Open JohanMollevik opened 5 years ago
Good catch. That's a very poor way to do this. I'm replacing it with:
return np.random.randint(0, self.len, self.n).tolist()
This supports cases until 10^20 at which point int64 overflows. So I guess it's nice if we can say we support permutation spaces until 10^20.
It seems the implementation could be replaced by using pythons built in random generation rather than numpys as python has optimized its implementation for ranges
import random ... return random.sample(range(self.len), k=self.n)
Are there ay problems with making a change like that?
Does the randint allows duplicates or not?
It indeed does. So let's use what you have proposed.
EDIT: correction to before >> here the constrain with overflow is at 10^18 so that's the supported limit.
That will have to do
If 10^18 proves limiting it would probably work well to add a fallback where if the requested number is bigger than that it selects random numbers in a loop until it has enough without duplicates.
The neat thing is that in this case with huge numbers the risk of selecting the same number several times in a row is vanishingly small as the range of the numbers are huge compared to the number of numbers requested.

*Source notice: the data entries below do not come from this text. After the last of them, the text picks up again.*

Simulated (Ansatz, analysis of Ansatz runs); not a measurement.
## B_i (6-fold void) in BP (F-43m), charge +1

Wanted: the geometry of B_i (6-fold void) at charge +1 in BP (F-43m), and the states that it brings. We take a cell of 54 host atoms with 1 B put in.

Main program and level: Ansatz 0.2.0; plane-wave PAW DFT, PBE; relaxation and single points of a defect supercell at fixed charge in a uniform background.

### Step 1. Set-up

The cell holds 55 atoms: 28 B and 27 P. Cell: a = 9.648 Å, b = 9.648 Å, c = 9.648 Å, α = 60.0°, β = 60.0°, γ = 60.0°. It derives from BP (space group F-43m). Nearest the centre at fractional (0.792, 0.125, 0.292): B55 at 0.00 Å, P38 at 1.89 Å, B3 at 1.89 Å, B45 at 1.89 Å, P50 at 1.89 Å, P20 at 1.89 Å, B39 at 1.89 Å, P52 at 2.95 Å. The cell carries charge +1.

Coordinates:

This will make the fallback take linear time in the common case instead of running the risk of not terminating which that approach can do with large fill factors.
This limit ended up being a problem for me, pull request https://github.com/autonomio/chances/pull/3
The CI failed, it seems to be complaining about unit test coverage, I will try to resolve that.
CI still fails but the error seems unrelated to this and looks more like a dependency problem, can you look and see if you see a cause?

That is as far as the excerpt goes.